Yes, definitely you can call class non-member function from class.
Here you are getting errors because of mainly two issue:
You are using vector but you haven't declared vector header file in your code.
#include<vector>
You are using class A pointer as a parameter to function "computeValue" which is defined before the class A.
So either define class A before function or use forward declaration concept.
Here is error free modified code:
#include<iostream>
#include<vector>
using namespace std;
**class A; //forward declaration of Class A**
int computeValue(vector<A*> ex) //Error - Use of undeclared identifier 'A'
{
//implementation of algorithm i
return 5;
}
class A
{
};
class B
{
int sam2()
{
return computeValue(exampleB); // Error - No matching function for call to 'computeValue
}
vector <A*> exampleB;
};
class D
{
public:
D()
{
cout<<"D constructor"<<endl;
}
int sam1 ()
{
return computeValue(exampleD);// Error - No matching function for call to 'computeValue
}
vector<A*> exampleD;
};
int main()
{
D d;
}
This code will give you output: "D constructor"
I hope this will help you.
Is this is wrong? Why? May I know what the standard says?
namespace N{
namespace N1{
namespace N2{
struct A{
struct B{
void fun();
};//B
}; //A
} //n2
}//n1
namespace N3{
void N1::N2::A::B::fun(){} //error
}//n3
}//n
int main()
{
return 0;
}
May I know why it is failing?
This is invalid due to ยง9.3/2:
A member function definition that appears outside of the class definition shall appear in a namespace scope enclosing the class definition.
The scope of the namespace N3 does not enclose the definition of the class B
Here is a much simpler example, that also fails to compile:
namespace N1 {
void f() ;
}
namespace N2 {
void N1::f() { }
}
To put the answer in plain English, the definition of a function or method which belongs to a class (or struct) needs to be in the same namespace as the class definition. In other words, you can't declare the function in one namespace and then define it in another.
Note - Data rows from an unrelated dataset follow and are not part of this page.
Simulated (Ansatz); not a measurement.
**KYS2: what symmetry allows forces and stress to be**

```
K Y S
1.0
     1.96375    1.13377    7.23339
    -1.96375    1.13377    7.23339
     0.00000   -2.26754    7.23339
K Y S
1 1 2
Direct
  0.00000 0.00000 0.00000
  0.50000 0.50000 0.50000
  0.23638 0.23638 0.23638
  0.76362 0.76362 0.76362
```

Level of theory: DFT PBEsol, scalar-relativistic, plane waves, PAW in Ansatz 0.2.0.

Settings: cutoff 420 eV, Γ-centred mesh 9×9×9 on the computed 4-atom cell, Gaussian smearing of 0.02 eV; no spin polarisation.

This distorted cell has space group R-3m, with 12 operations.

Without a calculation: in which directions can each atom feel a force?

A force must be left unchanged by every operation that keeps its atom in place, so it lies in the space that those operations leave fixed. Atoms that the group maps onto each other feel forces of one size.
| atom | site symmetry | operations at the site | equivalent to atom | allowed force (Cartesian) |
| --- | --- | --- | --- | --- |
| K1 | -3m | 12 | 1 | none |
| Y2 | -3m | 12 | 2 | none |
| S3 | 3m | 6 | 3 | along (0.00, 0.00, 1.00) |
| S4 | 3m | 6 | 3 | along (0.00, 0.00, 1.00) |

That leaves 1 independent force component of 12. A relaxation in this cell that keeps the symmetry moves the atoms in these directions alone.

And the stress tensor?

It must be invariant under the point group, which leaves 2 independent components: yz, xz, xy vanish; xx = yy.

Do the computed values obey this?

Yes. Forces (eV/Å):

I am reading "Local Classes" concept in Object-oriented programming with C++ By Balagurusamy (http://highered.mcgraw-hill.com/sites/0070593620/information_center_view0/).
The last line says "Enclosing function cannot access the private members of a local class. However, we can achieve this by declaring the enclosing function as a friend."
Now I am wondering how the highlighted part can be done?
Here is the code I was trying but no luck,
#include<iostream>
using namespace std;
class abc;
int pqr(abc t)
{
class abc
{
int x;
public:
int xyz()
{
return x=4;
}
friend int pqr(abc);
};
t.xyz();
return t.x;
}
int main()
{
abc t;
cout<<"Return "<<pqr(t)<<endl;
}
I know the code looks erroneous, any help would be appreciable.
Your friend statement is fine.
int pqr() {
class abc {
int x;
public:
abc() : x(4) { }
friend int pqr();
};
return abc().x;
}
int main() {
cout << "Return " << pqr() << endl;
}
Edit:
IBM offers this explanation for the issue raised in the comments:
If you declare a friend in a local class, and the friend's name is unqualified, the compiler will look for the name only within the innermost enclosing nonclass scope. [...] You do not have to do so with classes.
void a();
void f() {
class A {
// error: friend declaration 'void a()' in local class without prior decl...
friend void a();
};
}
friend void a(): This statement does not consider function a() declared in namespace scope. Since function a() has not been declared in the scope of f(), the compiler would not allow this statement.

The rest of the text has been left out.